Good players make their teams better on the field. Great players not only make their teams better, but make their teammates better in games and in practice. Sullivan belongs in the latter category.
“She’s a born leader and she makes our training sessions more intense,” Stanford head coach Paul Ratcliffe said about his senior captain. “She makes me want to be a better coach. She makes all of her teammates better. The level of intensity that she brings to every training session, everything she does just makes everyone want to get better.”
Although “born leader” in an oft-used descriptor, it is appropriate in Sullivan’s case. The 21-year old’s maturity and leadership has long been lauded. In 2014, she wore the armband for the U-20 World Cup Qualifying Tournament despite being the youngest member of the squad.
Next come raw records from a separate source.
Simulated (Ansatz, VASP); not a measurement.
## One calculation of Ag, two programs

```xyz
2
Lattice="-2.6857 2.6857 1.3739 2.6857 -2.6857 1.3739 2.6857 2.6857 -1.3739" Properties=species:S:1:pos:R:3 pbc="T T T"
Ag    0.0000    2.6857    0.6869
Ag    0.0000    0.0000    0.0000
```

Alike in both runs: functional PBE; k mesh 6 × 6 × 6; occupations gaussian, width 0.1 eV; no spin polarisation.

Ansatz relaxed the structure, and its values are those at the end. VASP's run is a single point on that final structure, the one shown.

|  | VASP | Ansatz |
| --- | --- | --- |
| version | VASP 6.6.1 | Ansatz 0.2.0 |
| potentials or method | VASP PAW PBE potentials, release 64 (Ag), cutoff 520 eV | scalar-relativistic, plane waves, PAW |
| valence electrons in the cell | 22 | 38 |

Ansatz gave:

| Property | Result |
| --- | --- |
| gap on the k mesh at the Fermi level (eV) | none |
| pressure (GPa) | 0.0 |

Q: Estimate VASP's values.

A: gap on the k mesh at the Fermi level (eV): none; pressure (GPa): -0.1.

A select group of players under Ratcliffe’s tutelage have been given the responsibility of captaincy for three-fourths of their Stanford careers including Rachel Van Hollebeke and Marisa Abegg. Sullivan is a member of this group. On Saturday, Ratcliffe admitted in hindsight he should have named the Virginia native captain a year sooner.
On the subject of her leadership ability, Sullivan is quick to deflect, finding that the attention she’s gotten for it isn’t warranted. Perhaps that type of reaction is fitting coming from a holding midfielder whose role includes doing the work that allows other people to shine.
“I think that our Stanford team has a lot of really good leadership and a lot of different leadership styles, and so I think I’m getting a lot of unnecessary credit,” Sullivan said. “I think so many people have different roles on this team and everyone has stepped up and fulfilled them and so my job’s been pretty easy.”
A subject the senior more keenly discusses is what she’s learned in the last year both as a player and a person, the key lessons she’s taken from her injury and the subsequent recovery concerned perspective and patience.
“I think now I’m like okay, whatever moment I’m in, I’m in it, and I can’t really change that and so just I’m embracing every moment and making the best out of it,” Sullivan said. “I developed as a person and (am) investing in relationships, my education, all that stuff.”
Those lessons were hard won as she dealt with the intense rehab, small incremental progress and the frustration of not being “herself’ on the soccer field. The midfielder had to work her way back both in terms of her skill set and her minutes on the field.
On Sunday, Sullivan attempted to put into words what it felt like to end her college career as a national champion. “I don’t think I’ve ever felt so like complete in my whole life,” she said.
Maybe a person can only truly understand what it means to be complete after losing, albeit temporarily, a big part of herself.